But that depends on the letters being used doesn't it? Only half your letters can be represented by 4-bits, and if those letters aren't used, then there's no saving.
So let's improve it. It's accepted that in the English language letters such as 'e', 'o', 't', 'i', and 'n' are much more common than the rest of the alphabet. Even sticking with our current encoding method, we could improve the performance of the technique by assigning these most common letters to the shorter bit substitutions:
e - 00
o - 01
t - 100
i - 101
n - 110
While this is a simple example, it reflects the principles of compression and how much of the work goes into finding new ways to encode more data into less bits. Some advances take an already effective method, and add to it, just as LZ77 and LZ78 led to LZW, and LZW led to PKZIP.
Which, in turn, leads us to dictionaries.
Dictionaries
It's implicit in our above example that we've already got a table in mind that maps letters to numbers. This is known as a dictionary, as it's a reference for the algorithm to look up the values for each letter. So what if you added whole words to the dictionary, and represented words with codes in the output? Suddenly words like 'the', 'david', 'makeover', and 'atomic' (you just had to... -ed) can all be reduced to numbers like 00, 01, 10, 11. The space savings increase. Indeed, entire paragraphs can be represented by a handful of numbers.
So dictionaries are another principle compressors use today, but their implementation is a science within itself.
Our above example is a static dictionary; we know in advance the substitutions we want to make. But static dictionaries have limitations. For one, what if the source file doesn't use many of the words in our dictionary? Feeding French into it, for example, won't yield a good result. Additionally, the decompressor needs to know the dictionary to decode the compressed form, so that needs to be sent (or be already present) with the output data.
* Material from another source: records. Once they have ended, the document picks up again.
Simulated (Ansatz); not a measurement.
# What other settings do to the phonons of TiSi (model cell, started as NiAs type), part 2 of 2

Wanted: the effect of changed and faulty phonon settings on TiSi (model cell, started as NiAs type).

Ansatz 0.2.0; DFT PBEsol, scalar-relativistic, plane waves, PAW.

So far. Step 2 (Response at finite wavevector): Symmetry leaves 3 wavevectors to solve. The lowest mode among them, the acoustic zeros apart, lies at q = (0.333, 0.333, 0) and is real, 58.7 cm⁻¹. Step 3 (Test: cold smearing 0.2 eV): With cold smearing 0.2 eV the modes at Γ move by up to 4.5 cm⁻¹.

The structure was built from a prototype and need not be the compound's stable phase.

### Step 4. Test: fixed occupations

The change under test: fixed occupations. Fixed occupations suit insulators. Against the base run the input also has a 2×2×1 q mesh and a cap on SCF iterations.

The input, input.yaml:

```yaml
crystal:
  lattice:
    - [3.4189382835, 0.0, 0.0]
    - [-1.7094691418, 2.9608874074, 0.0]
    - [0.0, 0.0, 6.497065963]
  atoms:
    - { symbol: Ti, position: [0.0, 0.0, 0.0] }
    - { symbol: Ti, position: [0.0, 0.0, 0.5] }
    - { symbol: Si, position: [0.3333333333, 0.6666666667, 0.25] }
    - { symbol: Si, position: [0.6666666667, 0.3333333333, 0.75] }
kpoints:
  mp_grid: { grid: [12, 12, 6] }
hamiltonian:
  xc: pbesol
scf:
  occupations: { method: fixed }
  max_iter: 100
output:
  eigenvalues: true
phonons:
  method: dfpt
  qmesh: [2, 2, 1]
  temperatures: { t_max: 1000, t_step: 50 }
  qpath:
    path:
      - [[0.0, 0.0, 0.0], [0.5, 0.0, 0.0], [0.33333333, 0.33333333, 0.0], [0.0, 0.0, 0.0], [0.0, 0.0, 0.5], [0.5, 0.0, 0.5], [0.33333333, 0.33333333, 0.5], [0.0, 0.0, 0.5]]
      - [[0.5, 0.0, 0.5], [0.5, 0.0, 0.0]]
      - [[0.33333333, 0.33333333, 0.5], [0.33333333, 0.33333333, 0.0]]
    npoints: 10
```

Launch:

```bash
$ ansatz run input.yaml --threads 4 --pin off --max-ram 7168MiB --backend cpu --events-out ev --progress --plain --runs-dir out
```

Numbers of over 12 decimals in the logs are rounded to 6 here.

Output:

An alternative is a semi-adaptive dictionary, one which is created by first scanning the input file and building a dictionary based on this. This would provide greater flexibility and better performance, but it's impractical and slow to scan a file in advance (think about compressing a 1GB file), not to mention uses up more system resources. Also, the dictionary needs to be sent with the output file, and a large dictionary can be counter-productive to the efficiency of the compression.
Which is why most dictionaries used today are fully-adaptive. This type of dictionary is created on the fly as the file itself is compressed, and it has a number of advantages. For example the first time the compressor comes across the word 'atomic' it stores it as is, and adds it to the dictionary. The next time is sees 'atomic', it simply adds an index reference to the dictionary. This method doesn't use many resources, is fast because it's not scanning in advance, and best of all you don't need to send the dictionary with the file - instead the decompressor simply performs the process in reverse: it'll see the word 'atomic', add it to its dictionary and assign an index, and thereafter expand all references of the index to 'atomic' as it writes the output file.
Lean, mean, and nifty cool. Which leads us to sliding windows.
Sliding Windows
Another principle that's used often comes about as a function of the dictionary. It's all well and good to build a dictionary on the fly, but especially with large files of disparate or binary data, a dictionary is going to have limits. How do you define a word or phrase (like 'lean' and 'mean') to match further in the file? How many bytes do you grab, and how large do you let the dictionary become?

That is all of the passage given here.